- Clergy
- Shabbat
This week we begin the Joseph saga in our Torah. Chanukah may seem like an unlikely time to think about forgiveness. The author, Stephen Mitchell, associates Joseph’s journey and character with the quality of forgiving in his retelling of the Joseph story, Joseph and the Way of Forgiveness.
Joseph is clearly betrayed by his brothers and his story could easily have been one about revenge, but our Torah teaches us a different path - showing that it is possible, even in the most glaring examples of injustice, to choose the path of forgiveness.
As clergy, we are allowed into intimate moments with families. We have seen families torn apart by differences and this is especially painful and evident when such rifts are still in place at the time of loss.
Joseph’s path to forgiveness is not one that denies that damage was done. He was separated from his homeplace, from his loving father, and faced many trials of his own without family support.
Mitchell imagines Joseph at the end of his life, giving thanks for the identity that belonged to him. “More than enjoyed: he had great respect for (his identity). It had known when to properly assert itself and when to step out of the way and give itself over to the unnamable. At those moments, there was not a trace of doing in it. It was a transparent vessel, an instrument, grateful to be used. But he was ready to leave this cherished identity behind now… He had no regrets. There was nothing further he wished for, nothing he had left undone. Everything was coming to completion, like a long piece of music that had almost arrived at its final chord.” When Joseph leaves this world, he does so having made amends with others and with himself.

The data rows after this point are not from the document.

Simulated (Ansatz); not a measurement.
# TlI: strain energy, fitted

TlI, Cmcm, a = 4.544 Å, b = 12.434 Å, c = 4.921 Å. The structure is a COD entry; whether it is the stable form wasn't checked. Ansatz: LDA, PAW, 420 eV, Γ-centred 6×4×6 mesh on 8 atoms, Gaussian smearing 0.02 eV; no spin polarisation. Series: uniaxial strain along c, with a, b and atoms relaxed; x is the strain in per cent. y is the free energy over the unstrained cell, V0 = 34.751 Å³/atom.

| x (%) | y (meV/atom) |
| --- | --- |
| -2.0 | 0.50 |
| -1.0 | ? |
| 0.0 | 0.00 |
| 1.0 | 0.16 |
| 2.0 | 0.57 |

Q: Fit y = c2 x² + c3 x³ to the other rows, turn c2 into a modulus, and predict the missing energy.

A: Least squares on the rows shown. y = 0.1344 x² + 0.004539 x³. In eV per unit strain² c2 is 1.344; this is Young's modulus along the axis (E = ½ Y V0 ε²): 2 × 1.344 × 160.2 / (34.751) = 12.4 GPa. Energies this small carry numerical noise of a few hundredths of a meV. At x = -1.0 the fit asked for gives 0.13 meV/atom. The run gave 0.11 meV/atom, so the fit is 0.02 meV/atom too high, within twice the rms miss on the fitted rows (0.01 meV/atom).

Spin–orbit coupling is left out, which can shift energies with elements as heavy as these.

When Joseph is approaching death, he makes his brothers swear an oath that they will bring his bones back into the land. In Hebrew the word etzem (bone) carries a double meaning. It can also mean essence. "And Moses took the bones of Joseph with him, for he had solemnly sworn the children of Israel, saying: 'God will surely remember you; and you shall carry up my bones away from here with you.’" (Ex 13:19)
The essence of Joseph is the quality of forgiveness. May we all have the strength to forgive and be forgiven as we carry the essence of Joseph forward in our own lives.